Seven Massachusetts Legislators Ask Gaming Commission for Financial Report on a Brockton Casino License
Seven Massachusetts lawmakers have asked the commonwealth’s Gaming Commission to delay licensing for a proposed casino in Brockton. If Massachusetts approves such a casino, then the Mashpee Wampanoag tribe would be exempt from paying state taxes on its own $1 billion casino which is under development at the moment.
The Wampanoag tribe’s casino, which is expected to be named the Mashpee Wampanoag Tribe’s First Light Resort & Casino, will be located on reservation land near Taunton.
The seven legislators who signed the letter are Paul Heroux (D-Taunton), Shawn Dooley (R-Norfolk), F. Jay Barrows (R-Mansfield), Steven Howitt (R-Bristol), Elizabeth Poirier (R-Bristol), Jeffrey Roy (D-Norfolk), and Richard Ross (R-Norfolk). The group of legislators asked the Massachusetts Gaming Commission to ask for the Revenue Division to conduct a study on the economic impact of forging ahead with the Brockton casino and foregoing the Wampanoag taxes.
Lawmakers Ask for Financial Evidence
In it letter to the commission, the lawmakers asked for evidence which “conclusively demonstrates that a tax-free casino in Taunton does not negatively affect total commonwealth tax collections.”
The signees said they are concerned that the First Light Resort will have a competitive advantage if it does not have to pay taxes. Not only do they believe the advantage will hurt the revenues of a Brockton casino, but it also will hurt the Plainridge Park Casino, a racetrack and slots parlor.
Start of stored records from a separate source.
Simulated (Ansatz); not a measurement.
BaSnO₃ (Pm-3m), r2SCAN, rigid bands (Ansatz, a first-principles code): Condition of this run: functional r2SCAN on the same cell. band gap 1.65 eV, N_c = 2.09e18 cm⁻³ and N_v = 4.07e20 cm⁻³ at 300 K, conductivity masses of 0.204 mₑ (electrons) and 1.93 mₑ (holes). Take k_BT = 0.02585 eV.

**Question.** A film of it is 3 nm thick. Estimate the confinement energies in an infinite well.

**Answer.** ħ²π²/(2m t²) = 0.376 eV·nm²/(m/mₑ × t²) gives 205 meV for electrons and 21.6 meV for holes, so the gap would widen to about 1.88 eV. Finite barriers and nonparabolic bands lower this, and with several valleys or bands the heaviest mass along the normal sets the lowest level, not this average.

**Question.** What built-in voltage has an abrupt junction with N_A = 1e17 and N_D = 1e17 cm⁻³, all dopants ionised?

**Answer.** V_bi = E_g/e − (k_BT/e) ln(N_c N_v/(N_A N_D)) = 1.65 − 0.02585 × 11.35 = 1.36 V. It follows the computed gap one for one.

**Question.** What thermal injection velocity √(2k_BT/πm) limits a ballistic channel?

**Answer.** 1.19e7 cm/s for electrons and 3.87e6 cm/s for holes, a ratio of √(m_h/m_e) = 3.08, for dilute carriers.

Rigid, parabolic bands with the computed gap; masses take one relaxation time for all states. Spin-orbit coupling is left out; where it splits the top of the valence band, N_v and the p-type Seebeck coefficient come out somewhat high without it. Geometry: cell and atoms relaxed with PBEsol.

The seven signees’ call for conclusive evidence is likely a reference to two separate reports which came to two diametrically opposed opinions on the decision ahead for the Gaming Commission.
Dueling Financial Reports
Mass Gaming & Entertainment, which hopes to secure the Brockton license, claims it has a report which says the competing Brockton and Taunton casinos would bring in more revenue for the state. Neil Bluhm, who owns Rush Street Gaming (Mass Gaming’s parent company), hired the Innovation Group to study the question. Innovation Group found in favor of the dual casinos.
For its part, the Wampanoag tribe commissioned a report by the respected Spectrum Gaming, which said the state would lose $28 million in revenue every year if it went through with its plan to build a Brockton casino.
Mashpee Wampanoag Tribe’s Gaming Compact
In a gaming compact with the state, the Wampanoag tribe agreed to pay the state of Massachusetts 17% taxes on their gaming revenues. That decision came with one major stipulation: they tribe would pay the seventeen percent only if it owned the only casino in Southeastern Massachusetts, known as Region C. The Native American tribe received approval to build a casino from the U.S. Ministry of the Interior, so it does not need the state’s approval to build its casino.
The Brockton casino is the third casino which was approved by a statewide vote in 2011, when the Massachusetts state treasury was reeling from the impact of the Global Recession. During that crisis, the Massachusetts Gaming Commission was given the right to license up to 3 non-tribal casinos.
MGM Springfield and Wynn Boston Harbor
The first two of those casinos already have been licensed by the commission. One is the Wynn Boston Harbor, which is set to be built in the city of Everett, one of the suburbs of Boston. The second casino is the MGM Springfield, which will be built in Western Massachusetts. In the planning stages, that left Southeastern Massachusetts as the third region to be considered.
The Massachusetts Gaming Commission plans to hold a hearing next Tuesday to determine whether to approve a license for Brockton. The applicant is Mass Gaming & Entertainment, which plans on developing a $677 million casinoa and hotel in Brockton, Massachusetts. The casino be less than 25 miles away from Taunton, and thus a direct competitor for gambling dollars.
Statements from Both Sides
The idea of building a casino adjacent to a billion-dollar competitor sounds like a disaster to the seven legislators. The their letter read, “The prospect of a tax-free casino operating within the commonwealth was not a rationale for either the Legislature’s decision to expand gaming, nor, we are sure, for the more than 1.2 million Massachusetts voters who supported our decision via referendum at the last election.”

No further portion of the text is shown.